This story was updated at 6:30 p.m. on May 8, 2018.
Clarification: The section of the following story that discusses blue light emergency phones should have made clear that the lack of cellphone bandwidth referred to the provider AT&T.
This story was based on reporting by Haley Barnett, Lorynne Benavides, Caitlyn Billups, Charles Clemmer, Laquiesha Coleman, Hayley Danley, Emily Dempster, Arlette Giles, Arianna Grupe, Hannah Harris, Sharla Harris, Nick Hernandez, Taylor Holbert, Jared Hopkins, Rachel Hopkins, Haley Ivey, Blanca Izquierdo, Emily Joliff, Ranlee Kunkel, Hannah Mabry, Katie McKamy-Bell, Miguel Melendez, Zane Parker, Ryli Pruitt, Tori Slade, Lauren Tipton, Marissa Vaughan, Emily Turner and Ashley Willits.
Among the six pages of incidents reported to the Tarleton State University Police Department crime log this semester, vehicle burglaries in parking lots, hit-and-run accidents and minor-in-possession of drugs or alcohol stood out as the crimes that occurred the most. Sexual assault and rape stood out as the most serious crime.
The number of total incidents in the Tarleton PD daily crime log as of April 18, when the reports were obtained, was 211. That’s down slightly from 216 for the same period in 2017.
“It seems pretty steady,” Tarleton Police Chief Matt Welch said of the number of incidents reported during this spring semester versus last year’s.

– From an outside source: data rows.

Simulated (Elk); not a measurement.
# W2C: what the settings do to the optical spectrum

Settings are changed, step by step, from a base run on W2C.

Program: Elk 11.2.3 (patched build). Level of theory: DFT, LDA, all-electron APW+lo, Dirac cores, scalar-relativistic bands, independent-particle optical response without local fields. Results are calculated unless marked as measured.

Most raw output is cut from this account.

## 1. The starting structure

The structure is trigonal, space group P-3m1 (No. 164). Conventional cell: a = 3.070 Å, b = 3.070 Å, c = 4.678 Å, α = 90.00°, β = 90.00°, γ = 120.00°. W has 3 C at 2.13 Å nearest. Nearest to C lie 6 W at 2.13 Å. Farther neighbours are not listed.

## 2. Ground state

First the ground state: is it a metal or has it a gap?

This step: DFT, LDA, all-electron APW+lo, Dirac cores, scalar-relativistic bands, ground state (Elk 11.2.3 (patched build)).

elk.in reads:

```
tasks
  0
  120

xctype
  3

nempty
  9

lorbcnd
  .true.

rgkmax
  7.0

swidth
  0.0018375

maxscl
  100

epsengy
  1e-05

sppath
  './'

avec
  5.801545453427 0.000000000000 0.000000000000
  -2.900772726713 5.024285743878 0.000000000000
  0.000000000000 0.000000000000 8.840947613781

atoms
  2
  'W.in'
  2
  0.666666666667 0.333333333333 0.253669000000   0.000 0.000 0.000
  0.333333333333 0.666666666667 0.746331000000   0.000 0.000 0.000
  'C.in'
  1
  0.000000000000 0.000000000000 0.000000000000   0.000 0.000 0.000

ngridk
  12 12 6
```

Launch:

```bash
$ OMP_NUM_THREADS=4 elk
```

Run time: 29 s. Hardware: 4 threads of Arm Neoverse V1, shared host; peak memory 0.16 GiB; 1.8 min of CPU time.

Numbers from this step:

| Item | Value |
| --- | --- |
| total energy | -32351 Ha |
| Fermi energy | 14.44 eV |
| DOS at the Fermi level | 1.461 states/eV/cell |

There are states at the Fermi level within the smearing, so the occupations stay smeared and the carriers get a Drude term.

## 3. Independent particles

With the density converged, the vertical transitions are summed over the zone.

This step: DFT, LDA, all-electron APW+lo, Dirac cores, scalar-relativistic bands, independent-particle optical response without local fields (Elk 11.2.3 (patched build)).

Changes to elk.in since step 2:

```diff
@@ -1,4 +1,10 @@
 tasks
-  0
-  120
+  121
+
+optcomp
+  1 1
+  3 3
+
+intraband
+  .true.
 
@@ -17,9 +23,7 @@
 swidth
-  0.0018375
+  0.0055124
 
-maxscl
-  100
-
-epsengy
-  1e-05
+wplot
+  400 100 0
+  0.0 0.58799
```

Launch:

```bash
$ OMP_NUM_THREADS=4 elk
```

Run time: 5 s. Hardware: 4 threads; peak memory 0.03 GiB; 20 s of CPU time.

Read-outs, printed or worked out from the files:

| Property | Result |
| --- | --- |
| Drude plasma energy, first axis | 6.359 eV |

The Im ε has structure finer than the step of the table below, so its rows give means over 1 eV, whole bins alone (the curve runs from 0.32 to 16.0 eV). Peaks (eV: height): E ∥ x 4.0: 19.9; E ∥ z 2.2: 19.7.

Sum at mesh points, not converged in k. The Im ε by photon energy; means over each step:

The National Council for Home Safety and Security ranks Tarleton 57th among the top 100 safest college campuses for 2017, and Welch hopes the statistics show that again this year. Texas universities ranked above Tarleton were Texas A&M University-Commerce, Texas Woman’s University, the University of Texas-El Paso, the University of North Texas, Texas A&M-College Station and Stephen F. Austin State University. Only two other Texas universities ranked in the top 100 – Texas State University at No. 80 and the University of Texas-Arlington at No. 84.
However, one crime that is up at Tarleton so far this year is vehicle burglaries.
On April 10, Tarleton police issued a crime alert about a rash of burglaries of motor vehicles. In many of the incidents, vehicles were not locked.
“That frustrates you,” Welch said. In one of the burglaries, the perpetrator even left the victim a sticky note warning her to keep her car locked, he added.
The Tarleton PD daily crime log showed that four vehicle burglaries occurred on April 9 and 10 at the P-28 parking lot adjacent to Chamberlin Elementary School. But Tarleton PD and Stephenville PD also received reports about incidents in which windows were broken to gain entry.
“Items taken from vehicles on Tarleton’s campus included camping gear, toolboxes, firearms and cash,” according to the crime alert distributed by email across campus.
A subsequent vehicle burglary in P-28 was reported on April 15.
“Most of those (happen) overnight,” Welch said. He noted that some students leave their cars in the parking lot for days.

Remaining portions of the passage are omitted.